Thoughts on Voelz and His Legacy

Dr. James Voelz is one of the most arrogant professors the LCMS has ever had. That would not be the most terrible quality for a man faithful and subservient to Scripture. But Voelz is an academic through and through and has advocated for a wicked postmodern approach to Scripture. According to his textbook and recent emails (published here in CN by request), Voelz seems shocked that he could be critiqued and treats the critics of his public theological teaching as though they have privately sinned against him. All this belies an insecurity—because published words will stand much longer than an author will be able to defend them.

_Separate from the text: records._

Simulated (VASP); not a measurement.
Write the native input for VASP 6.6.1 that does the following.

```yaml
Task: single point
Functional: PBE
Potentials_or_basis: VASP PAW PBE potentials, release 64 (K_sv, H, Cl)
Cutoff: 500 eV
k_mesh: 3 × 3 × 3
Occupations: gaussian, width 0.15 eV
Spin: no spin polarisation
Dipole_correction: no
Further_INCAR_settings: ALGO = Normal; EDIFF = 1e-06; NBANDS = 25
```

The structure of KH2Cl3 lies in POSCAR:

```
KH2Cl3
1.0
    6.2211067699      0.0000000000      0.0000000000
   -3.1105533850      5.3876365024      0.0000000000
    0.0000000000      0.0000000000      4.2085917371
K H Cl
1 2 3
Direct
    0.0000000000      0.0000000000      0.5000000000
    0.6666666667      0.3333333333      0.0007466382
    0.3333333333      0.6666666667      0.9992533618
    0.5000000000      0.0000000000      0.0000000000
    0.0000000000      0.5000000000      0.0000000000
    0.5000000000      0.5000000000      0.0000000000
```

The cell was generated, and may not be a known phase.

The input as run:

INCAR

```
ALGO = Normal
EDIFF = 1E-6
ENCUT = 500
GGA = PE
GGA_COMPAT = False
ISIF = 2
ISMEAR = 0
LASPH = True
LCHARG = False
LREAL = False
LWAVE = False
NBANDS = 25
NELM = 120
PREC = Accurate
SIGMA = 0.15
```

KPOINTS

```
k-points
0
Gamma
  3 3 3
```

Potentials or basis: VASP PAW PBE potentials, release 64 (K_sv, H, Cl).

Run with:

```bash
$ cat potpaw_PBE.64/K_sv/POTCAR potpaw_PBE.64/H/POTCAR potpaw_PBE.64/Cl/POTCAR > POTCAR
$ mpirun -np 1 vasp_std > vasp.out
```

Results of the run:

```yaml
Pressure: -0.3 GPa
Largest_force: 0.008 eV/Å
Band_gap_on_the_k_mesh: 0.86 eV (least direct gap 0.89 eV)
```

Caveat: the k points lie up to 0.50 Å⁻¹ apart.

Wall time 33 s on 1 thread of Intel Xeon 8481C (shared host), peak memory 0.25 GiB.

Voelz’ entire approach to Scripture can be categorized as magisterial. It is compatible with a secular approach—one that has landed him academic kudos but has not benefited the church in the training of humble pastors.

In his controversial hermeneutics book—now decades old—he casually compares reading Scripture to reading any other merely human document: “The interpretation of legal documents is greatly akin to scriptural interpretation, and many of the issues currently confronting Biblical interpreters confront interpreters of, e.g., the United States Constitution.” (What Does This Mean?: Principles of Biblical Interpretation in the Post-Modern World, St. Louis: Concordia Publishing House, 1995; 2nd rev. ed., 1997, 13). That is un-Christian and tantamount to a denial of Scripture’s divine inspiration. The Spirit who gave Scripture is also needed today by a reader to understand it (1 Cor. 2:14).

Citing (questionable and possible pagan) academics, Voelz also says, “It is apparent that scholars increasingly question whether there is only one original text for a given [biblical] book” (What Does This Mean?, 80).

As I have written previously:

Inspiration is not an ongoing process, it has to do with the historical writing of particular words. We can safely assume that the existing words in our Bibles had a beginning. Only by faith in His words can we trust that the Spirit is the origin of them. All arguments against Scripture based on distance from the originals is historical criticism. Man’s decision, even by the smartest scholars, cannot validate anything as God’s Word. The originals would not create more faith than our copies of copies, nor would they satisfy insatiable critics. (Confessing the Scriptural Christ against Modern Idolatry: Inspiration, Inerrancy, and Truth in Scientific and Biblical Conflict, 146)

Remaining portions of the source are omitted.